Chapter III
, §3, to be read after (7) on p. 74.
(8) _Hrozny_, a Hungarian scholar, published in the _Mitteilungen der deutschen Orient-Gesellschaft zu Berlin_, No. 56 (December, 1915), a new study of the problem of Hittite decipherment. Owing to the war the publication has not reached the writer. An excellent _résumé_ of it has, however, been published by Professor J. H. Moulton in the _Expository Times_, xxviii, 106 ff. (December, 1916).
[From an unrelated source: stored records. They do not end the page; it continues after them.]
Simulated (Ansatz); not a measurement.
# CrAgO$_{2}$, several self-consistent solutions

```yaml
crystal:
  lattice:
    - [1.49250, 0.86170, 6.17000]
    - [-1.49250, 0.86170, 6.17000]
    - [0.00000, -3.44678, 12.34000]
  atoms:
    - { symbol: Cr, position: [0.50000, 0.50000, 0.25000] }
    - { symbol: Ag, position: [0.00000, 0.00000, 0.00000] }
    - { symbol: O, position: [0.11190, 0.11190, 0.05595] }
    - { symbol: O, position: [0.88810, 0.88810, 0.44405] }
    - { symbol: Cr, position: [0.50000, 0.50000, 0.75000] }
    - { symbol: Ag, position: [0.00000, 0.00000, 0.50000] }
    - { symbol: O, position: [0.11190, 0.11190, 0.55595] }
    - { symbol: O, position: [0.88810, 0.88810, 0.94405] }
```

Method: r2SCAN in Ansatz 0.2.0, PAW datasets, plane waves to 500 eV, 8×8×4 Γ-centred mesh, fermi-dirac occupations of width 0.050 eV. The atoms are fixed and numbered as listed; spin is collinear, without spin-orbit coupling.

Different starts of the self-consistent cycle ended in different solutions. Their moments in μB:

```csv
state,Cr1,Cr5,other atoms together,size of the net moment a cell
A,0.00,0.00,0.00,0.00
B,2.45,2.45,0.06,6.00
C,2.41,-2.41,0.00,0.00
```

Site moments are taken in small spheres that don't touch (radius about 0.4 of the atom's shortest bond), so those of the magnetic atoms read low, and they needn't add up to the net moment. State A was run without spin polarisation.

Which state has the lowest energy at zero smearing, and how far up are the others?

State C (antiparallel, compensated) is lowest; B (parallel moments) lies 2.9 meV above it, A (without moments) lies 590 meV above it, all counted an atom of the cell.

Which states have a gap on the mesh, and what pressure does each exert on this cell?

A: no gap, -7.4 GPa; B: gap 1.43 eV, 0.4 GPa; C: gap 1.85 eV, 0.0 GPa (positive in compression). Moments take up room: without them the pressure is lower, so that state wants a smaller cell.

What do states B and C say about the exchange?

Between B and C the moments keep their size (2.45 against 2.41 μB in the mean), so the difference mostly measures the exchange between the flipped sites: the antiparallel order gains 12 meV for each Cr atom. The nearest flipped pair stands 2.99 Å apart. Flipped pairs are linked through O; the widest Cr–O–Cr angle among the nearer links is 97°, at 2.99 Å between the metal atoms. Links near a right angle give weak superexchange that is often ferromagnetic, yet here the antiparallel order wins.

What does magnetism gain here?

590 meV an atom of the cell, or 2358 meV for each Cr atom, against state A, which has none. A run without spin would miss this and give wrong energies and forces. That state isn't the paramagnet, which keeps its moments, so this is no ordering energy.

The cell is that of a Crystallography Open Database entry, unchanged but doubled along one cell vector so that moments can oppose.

It appears that in April, 1914, Professor Hrozny and Doctor Figulla went to Constantinople and copied cuneiform inscriptions from Boghaz Koi until the war recalled them. Hrozny’s study is based on this cuneiform material. He reaches the conclusion that Hittite is not only an Indo-European language, but that it also belongs to the western half of the Indo-European family. In other words, he finds it more closely related to Greek, Latin, Keltic, and the Teutonic tongues than to the Slavonic, Lithuanian, Armenian, and Persian languages, or to Sanscrit and its daughters. According to Hrozny, then, the Hittites came from western Europe, or the center from which the western European peoples radiated. He thinks they crossed into Asia by way of the Bosphorus. He supports his contention by some most interesting philological analogies. The Mitanni, on the other hand, belonged, he thinks, to the eastern half of the Indo-European family. They were closely related to the Slavs, Lithuanians, Armenians, Persians, etc. The indications seem to be that they entered Asia by way of the Caucasus. We await further evidence with great interest.